2 | Correlation Matrix
Correlation is a statistical measure that reflects the strength and direction of a linear relationship between two numerical variables. It is expressed on a scale ranging from -1 to 1, where each extreme and the midpoint have specific meanings:
- +1 (Perfect positive correlation): This value indicates a direct relationship where both variables increase or decrease together in a direct and constant proportion. It means that when one variable increases, the other also increases by the same amount.
- -1 (Perfect negative correlation): This value indicates an inverse relationship where one variable increases while the other decreases in direct and constant proportion. This means that an increase in one variable is accompanied by an equivalent decrease in the other.
- Close to 0 (No significant linear correlation): A value near zero suggests that there is no appreciable linear relationship between the variables. However, it is important to note that this does not rule out the possibility of other types of relationships, such as non-linear ones, between the variables.
Differences between covariance and correlation:
- Scale: Unlike covariance, whose values can be difficult to interpret directly because they depend on the units of measurement of the variables, correlation eliminates this issue by normalizing the results within a standard range of -1 to 1, making it easier to compare different datasets.
- Interpretation: While covariance only indicates the direction of the relationship (positive or negative), correlation provides both the direction and the strength of the relationship, making it more informative for statistical analyses where variables of different natures and scales are compared.
This understanding facilitates the interpretation and application of statistical analyses, especially in fields where the relationship between variables is crucial, such as finance, data science, and social research.
Graph of the Correlation Matrix
# Load the dataset
data(iris)
data_numeric <- iris[, 1:4]
# Calculate the correlation matrix
cor_matrix <- cor(data_numeric)
# Create a full correlation plot
corrplot(cor_matrix, method = "color",
type = "full",
diag = TRUE,
addCoef.col = "black",
tl.col = "black",
tl.srt = 45,
order = "original",
number.cex = 0.8,
col = colorRampPalette(c("#BB4444", "#EE9988", "#FFFFFF", "#77AADD", "#4477AA"))(200)) # Color palette
- Correlation of a variable with itself: On the diagonal of the matrix, we find the correlation coefficient of each variable with itself, which is always 1. This is because any variable is perfectly correlated with itself, by definition.
- Matrix Symmetry: The correlation matrix is symmetric with respect to its diagonal. This means that the values above the diagonal (upper triangle) are a mirror image of the values below the diagonal (lower triangle). Since each pair of variables appears reflected on both sides of the diagonal, it is often redundant to display both triangles.

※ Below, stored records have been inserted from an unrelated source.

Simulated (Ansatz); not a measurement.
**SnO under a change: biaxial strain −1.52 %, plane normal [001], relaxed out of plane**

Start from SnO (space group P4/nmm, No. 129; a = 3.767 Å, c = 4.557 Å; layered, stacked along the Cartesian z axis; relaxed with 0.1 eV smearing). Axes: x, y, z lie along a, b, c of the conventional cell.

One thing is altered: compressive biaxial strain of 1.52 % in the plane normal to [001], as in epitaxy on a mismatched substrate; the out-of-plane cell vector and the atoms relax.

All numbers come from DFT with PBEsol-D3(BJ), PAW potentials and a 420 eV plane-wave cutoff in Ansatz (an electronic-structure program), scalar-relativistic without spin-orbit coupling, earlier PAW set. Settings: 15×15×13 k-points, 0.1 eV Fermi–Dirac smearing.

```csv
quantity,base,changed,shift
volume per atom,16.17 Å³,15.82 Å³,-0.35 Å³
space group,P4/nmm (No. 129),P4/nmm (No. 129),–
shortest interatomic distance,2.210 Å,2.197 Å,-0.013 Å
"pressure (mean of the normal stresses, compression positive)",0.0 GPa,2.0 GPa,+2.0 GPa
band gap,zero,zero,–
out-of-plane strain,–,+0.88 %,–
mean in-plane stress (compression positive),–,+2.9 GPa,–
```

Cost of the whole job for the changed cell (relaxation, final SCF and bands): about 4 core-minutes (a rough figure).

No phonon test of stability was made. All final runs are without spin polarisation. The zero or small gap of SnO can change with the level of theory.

To avoid duplicating information and simplify visualization, it is common to show only the upper or lower triangle of the matrix. The following image displays only the unique correlation values by including only the upper triangle:
# Load the dataset
data(iris)
data_numeric <- iris[, 1:4]
# Calculate the correlation matrix
cor_matrix <- cor(data_numeric)
# Create a correlation plot showing only the upper triangle
corrplot(cor_matrix, method = "color",
type = "upper",
diag = TRUE,
addCoef.col = "black",
tl.col = "black",
tl.srt = 45,
order = "original",
number.cex = 0.8,
col = colorRampPalette(c("#BB4444", "#EE9988", "#FFFFFF", "#77AADD", "#4477AA"))(200))
This practice not only helps to simplify the information being visualized but also avoids confusion and facilitates the quick interpretation of relationships between variables, which is particularly useful in presentations or reports where clarity is essential.
Pearson and Spearman Correlation
In statistics, correlation analysis tools commonly use Pearson correlation by default. Pearson correlation measures the linear relationship between two quantitative variables. It is calculated as the ratio of the covariance of the variables to the product of their standard deviations.
- Pearson Correlation:
- Definition: Pearson correlation assesses the degree to which two quantitative variables are linearly related in a dataset.
- Ideal for: Pearson correlation is most appropriate when both variables are normally distributed (Gaussian distribution). Additionally, it assumes that the variables have a linear relationship and homogeneity of variances.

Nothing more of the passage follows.